Friday, March 3, 2017

Actors Know Stuff

No theatre lover, I. People on Broadway are still talking about the time Peggy took me to see The Phantom Of The Opera and I fell dead asleep, only regaining consciousness in time to see a giant chandelier plummeting earthward.

Image result for ed norton art carneyI had tried to figure the story out as it unwound in front of me, but when they started talking about a guy who lived in the subterranean sewers, all I could think of was Ed Norton >>> from The Honeymooners, and when the scene shifted to Paris, I was lost and yielded to sweet restoring sleep.

I hope I didn't snore,  But once I heard them singing, "Close your eyes
for your eyes will only tell the truth
and the truth isn't what you want to see," I closed my eyes, because THAT PLAY wasn't what I wanted to see.

You know who else felt that way? Abraham Lincoln! Chances are, he was a tired man by April, 1865, having just won another presidential election and a civil war.  But off he went to see "Our American Cousin" at Ford's Theater, and, well, you know how that turned out.

I've always been interested in reading about a man who had an even worse time at the theatre than any of us did. Here's something I find fascinating.  

John Wilkes Booth, the guy who killed Lincoln because he was unhappy about the way the Civil War turned out (as are a lot of people even yet today 🙍☹) was an actor by trade, and a pretty good one, very famous in his day, with no "Entertainment Tonight" to make him even more so.   

He planned the assassination for just the moment in the play of peak applause and laughter so that the sound of his gunshot would be drowned out by the hooting and hollering of the assemblage. As an actor, he knew the line to wait for, spoken by actor Harry Hawk:

"Well, I guess I know enough to turn you inside out, old gal, you sockdologizing old man-trap!"

This was enough to convulse a room full of people in 1865, you see.  

"Sockdologize" was a word they used a lot back then. It meant a knockout blow, enough to end a discussion.  

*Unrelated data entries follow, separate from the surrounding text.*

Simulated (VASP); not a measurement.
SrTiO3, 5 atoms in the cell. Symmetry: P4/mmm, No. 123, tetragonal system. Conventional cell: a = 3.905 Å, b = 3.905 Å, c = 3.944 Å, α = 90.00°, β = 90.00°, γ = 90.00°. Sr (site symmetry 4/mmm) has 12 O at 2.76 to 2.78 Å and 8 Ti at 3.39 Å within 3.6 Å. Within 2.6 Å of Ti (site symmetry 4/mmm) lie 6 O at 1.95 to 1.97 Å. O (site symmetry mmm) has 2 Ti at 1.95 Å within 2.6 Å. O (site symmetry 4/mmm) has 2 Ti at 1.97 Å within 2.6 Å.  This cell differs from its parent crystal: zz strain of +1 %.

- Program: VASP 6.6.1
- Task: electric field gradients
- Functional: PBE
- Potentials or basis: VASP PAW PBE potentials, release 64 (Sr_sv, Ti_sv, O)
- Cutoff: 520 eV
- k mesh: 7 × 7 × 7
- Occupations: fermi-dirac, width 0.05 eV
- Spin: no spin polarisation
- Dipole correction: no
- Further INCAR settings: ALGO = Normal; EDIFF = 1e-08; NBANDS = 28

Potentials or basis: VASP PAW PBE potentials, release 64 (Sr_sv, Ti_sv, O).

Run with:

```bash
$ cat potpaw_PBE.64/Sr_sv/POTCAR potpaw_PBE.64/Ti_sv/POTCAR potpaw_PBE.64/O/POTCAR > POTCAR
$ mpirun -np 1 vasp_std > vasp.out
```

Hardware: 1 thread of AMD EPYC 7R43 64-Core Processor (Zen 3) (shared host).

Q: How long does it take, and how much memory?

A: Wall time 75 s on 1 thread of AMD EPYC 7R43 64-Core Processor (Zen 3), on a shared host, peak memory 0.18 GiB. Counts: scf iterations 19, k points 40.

I'm afraid that no matter how much that guy down the street annoys you, you cannot go down there and threaten to sockdologize him.  For one thing, he wouldn't know what you mean, and for another, if he guessed, well, it sounds kind of...bizarre, unnatural, you know?

The word lives on in the current "I'm gonna sock you on the jaw!" but that hardly would put a crowd into paroxysms of laughter, would it?